As for Chadian Issa Serge Coelo in Tartina City, he opts for a historical reconstruction to expose the acts of violence committed in the past and show that the same people still hold the power. In the N’Djamena under the military dictatorship of the nineties, an terrifying colonel takes pleasure in torturing at will. The only moments we can breathe are when the torturers start their astonishing choreographies. The film does not lack strength but the burden of the representation tends to stifle the spectator.
A people in exile
Clearly, the prevailing tone was serious with violence recurrent in numerous films, none of them being comedies, except for the amusing yet a little superficial Africa Paradis by Beninese Sylvestre Amoussou (cf. criticism), which reverses the North-South immigration relation to better reveal the absurdities. The question of immigration was also raised in Early in the Morning by Guinean Gahité Fofana (cf. criticism), which tries to show the emptiness that triggers leaving.
The theme of the precariousness of a people who is unable to settle is at the centre of both Balafu Bakupa-Kanyinda’s Juju Factory (DRC), which, despite its multiple levels of writing marked the public of the Fespaco (cf. criticism), and the equally fascinating The Snake’s Smile by Guinean Mama Keïta, adapted from his play Nuit blanche. The film remains quite theatrical in its unity of time and place to orchestrate this night-time face-to-face à la Koltès between a prostitute and an African man in an isolated neighborhood. Threatened by a stranger, they are left with their shared solitude, their interior exile faced with rejection and prejudices. Their space is a wandering in a suspended time and this instability marks the mise en scène as much as the human relations. Like in Juju Factory, the exile of culture feeds on blending, uncertain hybridizations that disturb those that identitary exoticism might reassure.
The forgotten
Scandal on the margin of the festival: Morocco, which was attributed a special focus on one of the Continent’s foremost cinematic outputs, discovered that the official competition had selected only one bad television film, The White Wave by Mohamed Ali El Majboud. Shot in twelve days on digital video in the framework of a thirty-film order by the Moroccan government to Ali N’productions, Nabil Ayouch’s production company, the film is botched and perfectly uninteresting. The qualification of film was refused in Morocco and it could not, in any way, have represented a country that does so much for cinema today; a real model for its cultural policy, which each year offers beautiful films. But as it was one of the only ones that presented, the Fespaco chose it to find a balance between countries.

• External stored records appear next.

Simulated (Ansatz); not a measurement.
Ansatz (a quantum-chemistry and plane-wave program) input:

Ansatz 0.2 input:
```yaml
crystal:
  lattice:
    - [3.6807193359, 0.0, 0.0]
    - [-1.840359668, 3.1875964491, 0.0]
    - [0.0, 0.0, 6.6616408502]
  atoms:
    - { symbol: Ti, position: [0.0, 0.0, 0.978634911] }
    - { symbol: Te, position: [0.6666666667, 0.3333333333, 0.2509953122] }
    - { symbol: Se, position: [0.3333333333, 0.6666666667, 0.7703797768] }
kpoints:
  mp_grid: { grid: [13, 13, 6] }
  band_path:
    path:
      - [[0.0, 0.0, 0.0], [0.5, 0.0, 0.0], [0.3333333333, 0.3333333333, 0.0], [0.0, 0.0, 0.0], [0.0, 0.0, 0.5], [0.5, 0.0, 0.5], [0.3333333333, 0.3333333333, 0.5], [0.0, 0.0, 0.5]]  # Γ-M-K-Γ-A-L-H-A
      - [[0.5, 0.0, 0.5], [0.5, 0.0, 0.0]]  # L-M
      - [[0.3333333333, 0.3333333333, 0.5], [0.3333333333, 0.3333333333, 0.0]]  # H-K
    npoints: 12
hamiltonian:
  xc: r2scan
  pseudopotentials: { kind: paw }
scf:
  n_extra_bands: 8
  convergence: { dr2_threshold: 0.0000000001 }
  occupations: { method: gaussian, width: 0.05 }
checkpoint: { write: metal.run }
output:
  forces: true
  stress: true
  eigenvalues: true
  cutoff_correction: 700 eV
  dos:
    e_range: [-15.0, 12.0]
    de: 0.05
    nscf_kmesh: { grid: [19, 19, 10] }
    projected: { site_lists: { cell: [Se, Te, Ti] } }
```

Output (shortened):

Here lies the ambiguity of the Fespaco’s selection process. The 35mm criterion isn’t at all a guarantee; on the contrary, it creates an obsolete division as most films are shot on digital video. The lack of prospecting, something that all the major international festivals do, starting with the Cannes selections, forces to choose only between the films that take the initiative of entering the festival. If this is perhaps efficient for black Africa, it is less the case for the Maghreb which is less sensitive to the importance of the Fespaco, or for English-speaking African countries that have difficulty finding their place as no subtitling system is deployed.
No doubt this also explains the relative absence of South Africa which nonetheless won the Golden Stallion and other prizes in 2005, the Hollywood-style product Tsotsi (cf. criticism) not representing the country’s current dynamism. Egypt being traditionally almost absent and only represented this year by two films at the panorama of African cinemas- Mafesh Gher Kaka (None but that)by well-known Khaled El Haghar and Les loisirs (Awkat Faragh) by Mohamed Mostafa Kamal- the Africa’s three most prolific countries in terms of production were under-represented!
The festival on the hot seat
There is thus no Fespaco without problems, even if the organization of this 20th edition seemed to run quite smoothly, despite a jury that found itself without a hotel or even one time unable to go to a screening as its seats had been given to the family of officials! Also on the list of frictions, the guests’ flight back to France with the Libyan company (that won the bid over the other flight companies) was a difficult experience (multiple stop-overs, unconciliatory staff, missing luggage). The new headquarters augurs a fine future structure when its film theatre is completed, but this year was marked by a too scattered festival, the Independence Hotel playing a less important role as a meeting place.
This 20th anniversary, though it was eloquent, was surprisingly greatly trumpeted and didn’t benefit from any particular festivities. If the Fespaco wants to remain in competition with the Sithengi organized in Cape Town to become a major Pan-African festival, it needs curb nationalist overtones (a presenter who announces the Golden Stallion at the closing ceremony while wondering out loud if it will be for Burkina-Faso, debate-forums ignoring some of the feature films in competition, etc.).
It remains a convivial and welcoming festival that the whole town celebrates, where the often young public comes in big numbers, including to the seven outdoor screening venues set up by the CAN (2) in the popular neighborhoods that provides an excellent image on big screens and gathers big crowds.
The avenues opened up this year with the with the documentary competition that happily takes today’s evolutions in account. It overshadowed the Ecrans association (backed by Jean-Marie Teno)’s excellent Côté Doc program. It is true that the multiplication of programs in the festival and off (like that of the Film-makers’ and Producers’ Guild) makes the choices difficult for the cinema-goer, torn between the different places, not to mention the funding institutions’ multiple press conferences.
But here lies the destiny of great festivals. From now on, the challenge for the Fespaco is to manage the advent of digital technology and perfect its choices for the selection. As for African cinematographies, doesn’t this edition show that their challenge is to favor the renewal of generations and styles that achieve the alchemy of combining a popular dimension and a brave reflection upon the future?

(1) A daily magazine published six days in a row on 8 colored pages, printed in 3000 copies, Africiné was one of the festival’s events: the first of its kind (two issues came out in 2005 with less coverage), it was produced by a trainers’ workshop including about twenty journalists from eight West African countries, initiated by the African Federation of Film Critics with the support of Africalia and of the French Ministry of Foreign Affairs. The articles are available in full on www.africine.org.
(2) The Cinéma Numérique Ambulant is a network of associations set up in Africa and in France, that put together mobile teams to set up screenings in poor regions.